Feb. 23 (Bloomberg) -- The Obama administration said it won't defend the Defense of Marriage Act, the 1996 law that defines marriage as being between a man and a woman, in two lawsuits in federal courts in New York and Connecticut.

U.S. Attorney General Eric Holder stated his position in a letter today to John A. Boehner, the Ohio Republican who is speaker of the U.S. House of Representatives. The letter explains that the Justice Department has decided a key provision in the law violates constitutional equal protection rights.

In October, the administration said it was appealing rulings in federal court in Massachusetts that the act was an unconstitutional violation of states' rights.

"While the department has previously defended DOMA against legal challenges involving legally married same-sex couples," recent lawsuits challenging the constitutionality of the section of the law that defines marriage "have caused the president and the department to conduct a new examination," Holder said in today's letter.

President Barack Obama has long opposed the law, said Jay Carney, the White House press secretary. While the president views the law as unfair, he's still "grappling" with his views on same-sex marriage, Carney said. Obama reviewed Holder's recommendation on the issue "and concurred," Carney said.

Holder said in his letter that defending the Defense of Marriage Act in the cases at issue would require the Justice Department to support defining marriage as only a legal union between a man and a woman in cases where a regional federal appeals court has set no such precedent.

"The President and I have concluded that classifications based on sexual orientation warrant heightened scrutiny and that, as applied to same-sex couples legally married under state law," the section of the Defense of Marriage Act defining marriage as only a union between a man and a woman "is unconstitutional," he wrote.

In a separate statement, Holder said the law will remain in effect until Congress repeals it or a court issues a final ruling striking it down.

In Washington, initial reaction to the announcement on the New York and Connecticut cases was along partisan lines.

New York Representative Jerrold Nadler, a Democrat, praised Obama and Holder for "their leadership, integrity and courage."

Their decision "marks the first time that the federal government has recognized that the law designed to harm" gay Americans "cannot be justified," Nadler, who has sponsored legislation to repeal the law, said in a statement.

Michael Steel, a spokesman for Boehner, said in an e-mail he questions why Obama "thinks now is the appropriate time to stir up a controversial issue that sharply divides the nation" when "most Americans want Washington to focus on creating jobs and cutting spending."

House Democratic Leader Nancy Pelosi called the decision "a victory for civil rights, fairness and equality." In a statement, the California lawmaker praised Obama for "this bold step forward to ensure the federal government is no longer in the business of defending an indefensible statute."
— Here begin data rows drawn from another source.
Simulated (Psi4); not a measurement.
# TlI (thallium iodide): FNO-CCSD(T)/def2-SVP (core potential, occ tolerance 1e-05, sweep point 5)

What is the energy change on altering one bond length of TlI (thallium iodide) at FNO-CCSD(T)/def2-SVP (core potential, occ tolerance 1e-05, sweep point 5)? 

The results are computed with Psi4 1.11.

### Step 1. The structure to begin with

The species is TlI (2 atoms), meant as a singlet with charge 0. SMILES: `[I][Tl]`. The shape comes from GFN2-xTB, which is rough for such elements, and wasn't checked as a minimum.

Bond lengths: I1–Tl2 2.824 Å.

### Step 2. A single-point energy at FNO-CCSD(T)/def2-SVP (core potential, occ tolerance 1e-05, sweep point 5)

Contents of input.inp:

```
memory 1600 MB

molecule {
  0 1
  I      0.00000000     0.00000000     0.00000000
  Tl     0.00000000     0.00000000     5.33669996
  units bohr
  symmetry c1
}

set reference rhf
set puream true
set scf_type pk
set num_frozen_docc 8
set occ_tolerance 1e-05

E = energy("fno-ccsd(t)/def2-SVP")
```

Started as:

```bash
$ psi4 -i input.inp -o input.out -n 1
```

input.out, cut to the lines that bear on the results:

Edith Schlain Windsor, the plaintiff in the New York case, married another woman, the late Clara Spyer, in Canada in 2007, according to her complaint. While New York legally recognized their marriage, and afforded them the same protections as other married couples, the two women weren't considered married under federal law, she said.

The case claims that under federal tax law, the transfer of money and property doesn't trigger any estate law, and that because of the Defense of Marriage Act, Windsor was forced to pay more than $350,000 in taxes that she wouldn't have had to pay if her marriage to Spyer had been recognized under federal law.

Joanne Pedersen, who filed the Connecticut complaint, is a retired civil employee of the Department of the Navy's Office of Naval Intelligence who says she and her same-sex partner married in Connecticut in December 2008. Pedersen said she was denied permission to enroll her spouse, Ann Meitzen, in the Federal Employees Health Benefits Program because Meitzen didn't qualify as a family member under DOMA.

Pedersen said that while Meitzen, who has suffered from recurrent bouts of pneumonia, wanted to work only part-time, she can't afford to give up her full-time job's health insurance benefits, according to the complaint.

The cases are Windsor v. U.S., 1:10-cv-8435, U.S. District Court, Southern District of New York, and Pedersen v. OPM, 3:10- cv-1750, U.S. District Court, District of Connecticut.